Sermon – Jan 20, 2018

Jesus did this, the first of his signs in Cana of Galilee, and revealed his glory; and his disciples believed in him. John 2: 11

Today our lectionary gives us the third story of the revealing of Jesus to the Gentiles. In the coming of the Magi to the infant Lord on Epiphany, we were reminded that Jesus was sent by God for the sake of all people…not just a few special chosen ones. In his baptism by John in the Jordan River, we hear the very voice of God declaring Jesus to be his son and commanding the people to listen to him. Jesus is given heavenly authority to teach his people the deeper truths of God and how we, as his children should live our lives. Today at the wedding feast at Cana Jesus is revealed as Lord over all nature, able to alter the elements of earth as he pleased. In changing the water into wine he gives those with eyes to see a glimpse of his great power and for the first time begins to live into his identity as the Son of God.

I think that one of the most important lessons of the event at Cana is found in Jesus hesitancy to show himself openly by performing such a miraculous act. It was his mother who actually pushed him into it. Jesus, although obviously a friend of the wedding party, having been invited to the festivities with his family states his indifference to the plight of the host when all of his wine had been consumed. His mother ignores his protests and sends the servants to him with instructions to do whatever he says. His mother is convinced that he can and will do what he is able to do to help remedy the lack of wine and save the party. In the end, he does just that and the wine that he made was nicer than that which the host had first provided. God’s grace is indeed abundant.

So, what is the lesson in these stories for us today? Looking at the Gospel in light of the reading from Paul’s first letter to the Corinthians we hear that each of us has been given gifts by the spirit…gifts are given “for the common good”. While for most of us those gifts may not rise to the level of miraculous but we will be ready and able to offer insight and help into many situations for the benefit of others. Sometimes we will be given the opportunity to provide comfort in affliction or resources in times of dire need. Other times it may be like the wedding at Cana and we will have the chance to perform a service that makes someone happy or provides joy to the community at hand.

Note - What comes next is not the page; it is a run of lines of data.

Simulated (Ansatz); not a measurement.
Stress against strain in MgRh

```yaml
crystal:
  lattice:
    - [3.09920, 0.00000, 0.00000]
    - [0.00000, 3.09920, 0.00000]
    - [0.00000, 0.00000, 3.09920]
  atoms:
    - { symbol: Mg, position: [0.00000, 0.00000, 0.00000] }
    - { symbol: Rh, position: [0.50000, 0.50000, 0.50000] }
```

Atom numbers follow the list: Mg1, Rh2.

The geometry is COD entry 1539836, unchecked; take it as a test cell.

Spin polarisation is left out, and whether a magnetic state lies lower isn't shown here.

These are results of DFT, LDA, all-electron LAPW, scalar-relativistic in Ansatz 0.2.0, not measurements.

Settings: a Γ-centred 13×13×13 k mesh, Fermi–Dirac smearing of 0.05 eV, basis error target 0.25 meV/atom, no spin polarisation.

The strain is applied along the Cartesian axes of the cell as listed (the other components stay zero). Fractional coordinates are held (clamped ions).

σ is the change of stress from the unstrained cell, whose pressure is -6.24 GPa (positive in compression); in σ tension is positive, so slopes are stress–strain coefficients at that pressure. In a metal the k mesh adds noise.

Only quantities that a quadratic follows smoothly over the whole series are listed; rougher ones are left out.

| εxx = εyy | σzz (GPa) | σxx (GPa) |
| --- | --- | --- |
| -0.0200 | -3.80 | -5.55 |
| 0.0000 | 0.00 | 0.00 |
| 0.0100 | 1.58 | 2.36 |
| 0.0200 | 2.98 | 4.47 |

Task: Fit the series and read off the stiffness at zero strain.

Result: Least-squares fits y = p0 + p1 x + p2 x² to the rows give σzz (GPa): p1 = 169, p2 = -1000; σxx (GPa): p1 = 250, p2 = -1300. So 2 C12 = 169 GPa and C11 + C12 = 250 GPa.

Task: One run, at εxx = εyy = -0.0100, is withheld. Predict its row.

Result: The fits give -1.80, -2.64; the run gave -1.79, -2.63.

Our tasks as followers of Christ and the builders of God’s kingdom is to recognize our own gifts and to use them to the fullest while keeping an open mind to see the gifts in our brothers and sisters and perhaps help them find opportunities to use those gifts in the service of others. Like Jesus and his mother Mary, someone else may encourage us to use our gifts in a time when we are unsure of our own abilities. There are moments when others may see us more clearly than we see ourselves. It takes a bit of courage to act when one is uncertain of one’s abilities but God provides what we need when we need it for the good of the community. I trust this truth and have experienced it in my own life. We do not always know our own strength or recognize our own gifts but we can and should be open to the possibility that God can and will call us into the ministry that is best suited for us….where we can be the most help to our communities and to the world.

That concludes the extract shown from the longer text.